Dubai - Middle East and North Africa (Mena) lending fell to the lowest level in eight years as European banks retreat from the region due to the sovereign-debt crisis and as companies pursue record bond sales.
Borrowers based in a region that includes Gulf oil exporters Saudi Arabia and the United Arab Emirates raised $1.97 billion of syndicated loans in January and February, the lowest amount for the same period since 2004 and 40 per cent less than in the first two months of last year.
Europe’s debt woes, which led to last month’s €130bn ($172bn) bailout for Greece, is forcing European lenders to trim more than €775bn from their balance sheets. As a result, loan borrowing costs for companies and financial institutions in the Middle East and North Africa rose to an average 210 basis points more than benchmark rates since October from 196 basis points in the first nine months of 2011, according to data compiled by Bloomberg.
“Many international banks are experiencing their own difficulties, for example capital constraints, and are less inclined to participate in syndications in the region,” Philip Smith, senior director of financial institutions at Fitch Ratings Ltd, said in a telephone interview in London on March 2.
Pricing may also affect syndicated loan volumes as international lenders try to obtain higher spreads, Smith said.

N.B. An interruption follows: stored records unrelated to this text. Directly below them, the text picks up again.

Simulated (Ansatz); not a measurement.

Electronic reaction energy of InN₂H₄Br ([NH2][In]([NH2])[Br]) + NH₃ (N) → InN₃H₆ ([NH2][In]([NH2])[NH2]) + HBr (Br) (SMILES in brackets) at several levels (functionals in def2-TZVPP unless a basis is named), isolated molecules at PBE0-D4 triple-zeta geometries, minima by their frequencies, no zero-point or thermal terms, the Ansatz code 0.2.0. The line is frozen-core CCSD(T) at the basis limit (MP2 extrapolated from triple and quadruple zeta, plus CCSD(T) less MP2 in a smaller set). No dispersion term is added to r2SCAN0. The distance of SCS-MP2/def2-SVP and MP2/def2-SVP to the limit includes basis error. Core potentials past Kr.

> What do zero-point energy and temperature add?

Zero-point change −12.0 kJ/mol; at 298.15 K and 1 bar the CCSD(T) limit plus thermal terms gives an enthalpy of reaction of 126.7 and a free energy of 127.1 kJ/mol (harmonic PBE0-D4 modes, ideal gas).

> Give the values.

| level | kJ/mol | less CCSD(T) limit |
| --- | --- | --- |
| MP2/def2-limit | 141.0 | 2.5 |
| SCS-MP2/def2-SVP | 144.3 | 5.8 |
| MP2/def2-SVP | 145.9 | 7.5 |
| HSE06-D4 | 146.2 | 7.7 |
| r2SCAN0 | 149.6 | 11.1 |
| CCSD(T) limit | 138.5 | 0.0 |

An increase in risk appetite this year has meant regional companies are able to borrow money more cheaply through bond sales. During the first two months of 2012, companies in the region raised a combined $9.2bn from conventional and Islamic bond sales, the most since Bloomberg began tracking debt sales in the region in 1999. That surge compares with $1.1bn in same two months last year, Bloomberg data show.
Average yields on corporate bonds in the Middle East declined 25 basis points, or 0.25 of a percentage point, so far in 2012 to 4.969 per cent on March 2, according to the HSBC/Nasdaq Dubai Middle East Conventional Corporate US Dollar Bond Index.
“Historically, bond issuance in the region has been quite low but this is changing as the market matures,” Smith said.
Sales of sukuk, which comply with Islam’s ban on paying interest, surged more than eight-fold to $5.9bn in the predominately Muslim Gulf Arab region so far this year.
That includes a $4bn Islamic bond sale by the civil aviation authority of Saudi Arabia, a nation of 28 million people which has committed to investing more than $500bn to develop infrastructure and create jobs for youth.
Companies in the Middle East had long favored bank loans over bonds due to the lack of development of regional debt markets. In 2007, Middle Eastern companies raised a record $109.6bn in syndicated loans, while bonds in the region amounted to $34.3bn, data compiled by Bloomberg show.
That year, all of the top 10 mandated banks for Middle East and North Africa lending were based outside the region, including seven from Europe. European banks have since scaled back their regional business as European Union governments take steps to contain the sovereign-debt crisis, leading to a rise in borrowing costs.
“If the international banks are retreating we can see local banks taking up the balance,” Alexis Postel-Vinay, head of loans syndications, Middle East at BNP Paribas said in an e- mailed response to questions on February 29. Capital ratios of most UAE banks exceed 20 per cent, which are “much higher” than many European and US institutions, he said.
In 2011, syndicated lending in the Middle East and North Africa fell to $43.3bn, the lowest level since 2009, and only three of the top-10 banks were from Europe, data compiled by Bloomberg show. Regional lenders including National Bank of Egypt took up four of the top spots. So far in 2012, half of the top 10 mandated banks are based in the Arab world.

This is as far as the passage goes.